Each check can optionally specify a level of “alive” or “ready”. These have semantic meaning: “alive” means the check or the service it’s connected to is up and running; “ready” means it’s properly accepting network traffic. These correspond to Kubernetes “liveness” and “readiness” probes.

When Juju creates a sidecar charm container, it initialises the Kubernetes liveness and readiness probes to hit the /v1/health endpoint with ?level=alive and ?level=ready filters, respectively.

Ready implies alive, and not alive implies not ready. If you’ve configured an “alive” check but no “ready” check, and the “alive” check is unhealthy, /v1/health?level=ready will report unhealthy as well, and the Kubernetes readiness probe will act on that.

If there are no checks configured, Pebble returns HTTP 200 so the liveness and readiness probes are successful by default. To use this feature, you must explicitly create checks with level: alive or level: ready in the layer configuration.

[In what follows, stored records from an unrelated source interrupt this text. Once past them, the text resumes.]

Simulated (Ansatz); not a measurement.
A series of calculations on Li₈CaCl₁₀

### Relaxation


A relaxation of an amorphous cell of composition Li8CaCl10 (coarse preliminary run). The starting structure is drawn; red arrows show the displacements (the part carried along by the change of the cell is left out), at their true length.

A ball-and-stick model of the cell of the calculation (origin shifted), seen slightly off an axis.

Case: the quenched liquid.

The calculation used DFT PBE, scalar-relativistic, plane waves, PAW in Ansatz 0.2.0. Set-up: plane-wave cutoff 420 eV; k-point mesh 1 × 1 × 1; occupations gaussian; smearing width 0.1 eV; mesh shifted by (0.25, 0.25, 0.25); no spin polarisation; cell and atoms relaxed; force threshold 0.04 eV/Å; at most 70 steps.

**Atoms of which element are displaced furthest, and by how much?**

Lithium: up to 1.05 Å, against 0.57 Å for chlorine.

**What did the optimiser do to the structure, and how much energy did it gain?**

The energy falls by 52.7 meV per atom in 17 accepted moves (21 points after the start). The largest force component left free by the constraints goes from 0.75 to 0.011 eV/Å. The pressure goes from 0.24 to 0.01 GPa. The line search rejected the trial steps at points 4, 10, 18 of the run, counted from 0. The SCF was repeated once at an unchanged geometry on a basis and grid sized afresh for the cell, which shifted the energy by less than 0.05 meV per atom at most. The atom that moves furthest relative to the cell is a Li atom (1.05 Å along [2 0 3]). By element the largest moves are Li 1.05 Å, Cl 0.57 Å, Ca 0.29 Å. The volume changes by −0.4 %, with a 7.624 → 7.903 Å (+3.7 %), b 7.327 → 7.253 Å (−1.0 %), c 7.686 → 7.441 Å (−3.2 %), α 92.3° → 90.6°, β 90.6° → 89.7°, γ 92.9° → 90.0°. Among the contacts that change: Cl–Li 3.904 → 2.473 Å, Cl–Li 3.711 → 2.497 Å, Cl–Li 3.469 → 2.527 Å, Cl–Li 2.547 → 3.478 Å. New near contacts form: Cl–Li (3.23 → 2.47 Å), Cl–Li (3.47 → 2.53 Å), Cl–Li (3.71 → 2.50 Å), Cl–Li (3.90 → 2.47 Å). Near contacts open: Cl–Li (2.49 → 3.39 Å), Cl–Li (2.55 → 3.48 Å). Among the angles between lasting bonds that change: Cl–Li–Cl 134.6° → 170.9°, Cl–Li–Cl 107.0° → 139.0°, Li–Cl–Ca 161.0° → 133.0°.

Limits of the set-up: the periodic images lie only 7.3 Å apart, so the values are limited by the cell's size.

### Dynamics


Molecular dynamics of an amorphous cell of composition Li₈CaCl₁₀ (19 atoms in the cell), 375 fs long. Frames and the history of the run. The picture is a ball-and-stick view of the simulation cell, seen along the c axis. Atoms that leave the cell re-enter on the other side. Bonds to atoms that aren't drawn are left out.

Consider the K8s liveness success (level=alive check) to mean “Pebble is alive” rather than “the application is fully alive” (and failure to mean “this container needs to die”). For charms that take a long time to start, you should not have a level=alive check (if Pebble’s running, it will report alive to K8s), and instead use an ordinary Pebble check (without a level) in conjunction with on-check-failure: restart. That way Pebble itself has full control over restarting the service in question.

Test checks

version:

Scenario 7.0

To test charms that use Pebble check events, use the Scenario CheckInfo class and the emit the appropriate event. For example, to simulate the “http-test” check failing, the charm test could do the following:

def test_http_check_failing():
    ctx = scenario.Context(PostgresCharm)
    check_info = scenario.CheckInfo("http-test", failures=3, status=ops.pebble.CheckStatus.DOWN)
    container = scenario.Container("db", check_infos={check_info})
    state_in = scenario.State(containers={container})

    state_out = ctx.run(ctx.on.pebble_check_failed(container, check_info), state_in)

    assert state_out...

Manage files in the workload container

Pebble’s files API allows charm authors to read and write files on the workload container. You can write files (“push”), read files (“pull”), list files in a directory, make directories, and delete files or directories.

Push

Probably the most useful operation is Container.push, which allows you to write a file to the workload, for example, a PostgreSQL configuration file. You can use push as follows (note that this code would be inside a charm event handler):

config = """
port = 7777
max_connections = 1000
"""
container.push('/etc/pg/postgresql.conf', config, make_dirs=True)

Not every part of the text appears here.